But not everyone was impressed with this rare display of governmental

efficiency. Swiftly rebounding from the whiplash, a collection of states quickly

moved to intervene in the various lawsuits challenging the rule around the country

(including this one), arguing that because the federal government was now

demonstrably in cahoots with the plaintiffs, the states should be allowed to take up

the mantle of defending the Trump-era rule. Pointing to the fact that the Supreme

Court had both stayed multiple lower courts’ injunctions of the rule and—until the

new administration voluntarily dismissed its appeals—planned to review the rule’s

validity, the states contended there is something amuck about the federal

government’s new rulemaking-by-collusive-acquiesce.

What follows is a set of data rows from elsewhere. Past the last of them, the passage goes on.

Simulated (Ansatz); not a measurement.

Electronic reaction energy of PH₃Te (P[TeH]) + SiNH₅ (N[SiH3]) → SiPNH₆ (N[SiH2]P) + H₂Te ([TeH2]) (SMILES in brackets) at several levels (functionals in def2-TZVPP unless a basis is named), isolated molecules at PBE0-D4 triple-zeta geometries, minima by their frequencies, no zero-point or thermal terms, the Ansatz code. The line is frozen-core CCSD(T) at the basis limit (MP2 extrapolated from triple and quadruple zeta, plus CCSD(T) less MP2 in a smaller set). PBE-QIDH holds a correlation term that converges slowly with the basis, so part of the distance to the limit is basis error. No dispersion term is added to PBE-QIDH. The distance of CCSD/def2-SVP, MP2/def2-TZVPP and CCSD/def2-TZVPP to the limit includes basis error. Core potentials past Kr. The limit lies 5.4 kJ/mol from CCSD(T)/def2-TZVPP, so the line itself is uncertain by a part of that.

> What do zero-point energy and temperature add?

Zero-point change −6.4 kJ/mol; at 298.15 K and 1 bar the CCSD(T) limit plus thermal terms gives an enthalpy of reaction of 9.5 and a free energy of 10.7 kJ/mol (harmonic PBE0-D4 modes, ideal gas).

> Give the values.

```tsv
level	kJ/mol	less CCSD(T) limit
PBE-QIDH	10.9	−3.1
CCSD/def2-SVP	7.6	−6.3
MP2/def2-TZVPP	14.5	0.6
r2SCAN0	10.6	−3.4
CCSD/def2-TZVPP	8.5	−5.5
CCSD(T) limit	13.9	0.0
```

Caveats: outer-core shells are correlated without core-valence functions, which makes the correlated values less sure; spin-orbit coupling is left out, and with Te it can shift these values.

2 The panel majority denies the states’ motion for intervention. I conclude

intervention is warranted, and therefore respectfully dissent. Before explaining why,

I first provide some background on the Public Charge rule and the legal challenges

to it. And after explaining why we should have granted intervention, I briefly

conclude with what I think might be a possible solution to this novel problem of a

new federal administration deliberately (1) short-circuiting the normal APA process

by using a single judge to engage in de facto nationwide rulemaking and (2) locking

in adverse legal precedents that the Supreme Court has already signaled are highly

questionable.

I. Background

A. The term “Public Charge”

The term “public charge” has been a part of our country’s statutory

immigration lexicon for more than a century. City & County of San Francisco v.

USCIS, 981 F.3d 742, 749 (9th Cir. 2020) (noting the first use in the Immigration

Act of 1882). The most recent regulatory interpretation of that term has prompted

various circuits across the nation to spill much ink arguing over its precise historical

contours. See, e.g., Cook County v. Wolf, 962 F.3d 208, 222–29 (7th Cir. 2020);

New York v. U.S. Dep’t of Homeland Security, 969 F.3d 42, 63–80 (2d Cir. 2020);

CASA de Md., Inc. v.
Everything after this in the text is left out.